[Slony1-general] Modifying SLON_DATA_FETCH_SIZE

Thu Jan 17 07:57:46 PST 2008

Note I've changed the subject to make that seem more relevant...

Cyril SCETBON <cyril.scetbon at free.fr> writes:
> Here are the plots of several metrics taken with the original slon
> binary (25 september 2007) and with the new slon binary (including
> modifications of static variables, 16 october 2007)

The graphs aren't quite well enough marked to figure out what's
what...

Is the first one, where "delay" times seem to stay low, but where
there are pretty regular spikes for everything else, the modified
slon, and the second one, where there are fewer but generally rather
higher spikes, represents the "stock" slon?

If what I *think* I am seeing is correct, then there looks as though
there may be some value in increasing the default value for
SLON_DATA_FETCH_SIZE, but I think I need to understand this better.

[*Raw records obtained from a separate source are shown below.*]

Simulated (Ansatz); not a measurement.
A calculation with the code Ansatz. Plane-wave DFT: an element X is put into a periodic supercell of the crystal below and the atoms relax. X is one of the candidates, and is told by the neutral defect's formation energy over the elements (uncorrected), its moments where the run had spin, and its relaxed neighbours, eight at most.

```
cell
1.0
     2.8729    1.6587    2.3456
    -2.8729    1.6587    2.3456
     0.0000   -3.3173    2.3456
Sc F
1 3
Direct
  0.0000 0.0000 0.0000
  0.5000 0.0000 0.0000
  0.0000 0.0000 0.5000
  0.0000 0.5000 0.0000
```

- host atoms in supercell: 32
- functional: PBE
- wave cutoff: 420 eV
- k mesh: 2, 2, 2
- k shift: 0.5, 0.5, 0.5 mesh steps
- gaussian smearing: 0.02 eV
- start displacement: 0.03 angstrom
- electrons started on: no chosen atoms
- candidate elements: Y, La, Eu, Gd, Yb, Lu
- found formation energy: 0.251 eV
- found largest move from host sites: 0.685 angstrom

You might want to comment on some of the lines, and relative
interpretations.  Also, it's not clear what you set
SLON_DATA_FETCH_SIZE to.

What would seem ideal to me would be to have 3 or 4 graphs, where
there is an attempt to keep as many similarities as possible...  Thus,
my "ideal" would involve the following sorts of properties:

 - Preferably, each run would be at about the same time of day, or
   whatever is relevant such that we can expect to see similar
   performance characteristics;

 - It would be nice to have some information on each graph indicating
   amounts of replication traffic (e.g. - numbers of tuples getting
   replicated) so that we can see how well they compare.

 - Multiple runs, and hence multiple graphs, varying on SLON_DATA_FETCH_SIZE:
   - One with the "baseline" of 100
   - One with SLON_DATA_FETCH_SIZE = 400
   - One with SLON_DATA_FETCH_SIZE = 1600
   - One with SLON_DATA_FETCH_SIZE = 3200

  Those numbers are scaling up by a factor of x4 each time, so that we
  can see a pretty wide range of increase.

 - If you can track the size of the slon processes, that may also be
   useful; it might turn out that increasing SLON_DATA_FETCH_SIZE to
   5000 has wonderful performance effects as long as you have 4GB of
   memory available, but that the slon will start swapping if you have
   more modest hardware :-(.

 That may be a lot of work, which I obviously can't make you do :-).
 It may be that further explanations of what is in the two existing
 graphs will tell us enough to come up with a better value than
 SLON_DATA_FETCH_SIZE = 100.

My expectation is that we'll discover that most of the benefits,
e.g. - most of the reshaping of performance, come from the early
increases, and that this comes at only modest memory consumption
costs, and that further improvements would be costlier.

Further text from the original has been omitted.